Relative Velocity and Acceleration in a Plane Click here for discussion of relative acceleration.

 

 

Example:  The planar mechanism shown below consists of two rigid links, AB of length L and BC of length 2L, pinned at A, B, and C.  The slider ,C, moves along the guide track at an angle θ.  At the

 instant shown, link AB rotates counterclockwise at a constant angular velocity given by  ω =  ωo k rad/sec .  Find the angular velocity of link BC, the velocity of the slider, C, and the instantaneous center of link BC.  All lengths are in feet.
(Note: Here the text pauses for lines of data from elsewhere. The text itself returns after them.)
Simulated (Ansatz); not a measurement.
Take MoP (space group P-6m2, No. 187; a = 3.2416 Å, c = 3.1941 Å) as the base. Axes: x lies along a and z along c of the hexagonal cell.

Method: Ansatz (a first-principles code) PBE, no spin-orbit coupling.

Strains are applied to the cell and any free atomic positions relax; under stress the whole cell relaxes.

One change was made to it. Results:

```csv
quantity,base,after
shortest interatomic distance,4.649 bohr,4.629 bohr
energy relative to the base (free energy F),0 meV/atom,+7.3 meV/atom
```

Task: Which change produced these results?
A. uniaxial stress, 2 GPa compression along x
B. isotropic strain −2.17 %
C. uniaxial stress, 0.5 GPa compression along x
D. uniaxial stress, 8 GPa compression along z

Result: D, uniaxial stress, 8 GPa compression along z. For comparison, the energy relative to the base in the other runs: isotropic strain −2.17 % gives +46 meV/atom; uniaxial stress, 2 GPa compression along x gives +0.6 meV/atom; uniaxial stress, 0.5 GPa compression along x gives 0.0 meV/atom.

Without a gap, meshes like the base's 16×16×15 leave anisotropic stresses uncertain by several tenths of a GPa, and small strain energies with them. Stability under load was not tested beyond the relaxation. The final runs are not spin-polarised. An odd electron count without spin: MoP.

                                        

 

 

Strategy:  Apply the relative velocity equation between points A and B on link AB and between

B and C on link BC.  Locate the instantaneous center of link BC by the intersection of lines

perpendicular to the velocity of points B and C.

 

 

Solution:    vB  =  vA  +  vB/A  =  vA  +  ωo k x L i  =  L ωo j 

 

          vC  =  vB  +  vC/B  =  L ωo j  +  ωBC k x 2L i  =  ( L ωo + 2L ωBC ) j 

 

 

Since the slider is constrained to move along the guide       vC  =   vC (  cos θ i  +  sin θ j )

 

 So                        vC (  cos θ i  +  sin θ j )  =  ( L ωo + 2L ωBC ) j   

 

Equate scalar components:     vC  cos θ  =  0   and     vC  sin θ   =  ( L ωo + 2L ωBC )

 

From the  i-component:    vC  = 0   and from the j-component    L ωo + 2L ωBC  =  0

 

Therefore    vC  =   0 i + 0 j  ft/sec  and    ωBC  =  ˗ (1/2) ωo k    (results)

 

 

Next locate the instantaneous center for link BC.

                                       

 

Perpendiculars intersect at C.  Therefore  C  is the instantaneous center for link BC.      (result)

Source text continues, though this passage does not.